Let’s investigate the relationship between fare amount, hour of day, weekday and payment type:

taxi.new %>%
  filter(fare_amount < 100,payment_type_label %in% c('Credit Card','Cash')) %>%
  group_by(weekday,hour.trip.start,payment_type_label) %>%
  summarize(mean.fare=mean(fare_amount)) %>%
  ggplot(aes(x=hour.trip.start,y=mean.fare,color=payment_type_label,group=payment_type_label)) + 
  geom_point(size=2) + geom_line() + 
  facet_wrap(~weekday,nrow=1)+
  scale_x_discrete(breaks=c(0,6,12,18))+
  ylab('Mean Fare ($)') + xlab('Hour of Trip Start')+ggtitle('Mean Fares by Time of Day and Weekday')

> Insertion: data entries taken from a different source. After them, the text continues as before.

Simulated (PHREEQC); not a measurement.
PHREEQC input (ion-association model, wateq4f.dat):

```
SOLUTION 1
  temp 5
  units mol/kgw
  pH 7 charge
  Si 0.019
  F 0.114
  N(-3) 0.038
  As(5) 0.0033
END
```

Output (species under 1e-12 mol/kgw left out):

Mean fares tend to be $2-$3 higher for credit card trips.

Taxi Exercise 2: Tips

Visualize relationships between tips and payment type and tips and weekday and time of day. The dollar amount of tip is tip_amount.

Taxi Exercise 3: Passenger Count

Can you find any interesting patterns for passenger count?

Case Study: New York Citibike

In this section we will visualize parts of the citibike data introduced in the Group Summaries section. We start by reading in the data and adding a few transformations:

citibike <- readRDS('data/201508.rds') %>%
  mutate(day = factor(mday(as.Date(start.time, "%m/%d/%Y"))),
         start.hour=factor(start.hour))

How many trips are there for each hour of the day? Let’s check:

ggplot(data=citibike,aes(x=start.hour)) + geom_bar() + xlab('Time of Day') + ylab('Number of Trips')+
  theme(axis.text.x  = element_text(size=8,angle=90))

Hmmm…looks like there are large rush hour effects - both morning and afternoon. But it this true for both user segments?

ggplot(data=citibike,aes(x=start.hour)) + geom_bar() + xlab('Time of Day') + ylab('Number of Trips')+
  theme(axis.text.x  = element_text(size=8,angle=90)) + facet_wrap(~usertype)

No - rush hour spikes seems to be limited to the “Subscriber” segment.

How about trips by weekday?

ggplot(data=citibike,aes(x=weekday)) + geom_bar() + xlab('Day of Week') + 
  ylab('Number of Trips') + ggtitle('Number of Bike Trips by Day of Week')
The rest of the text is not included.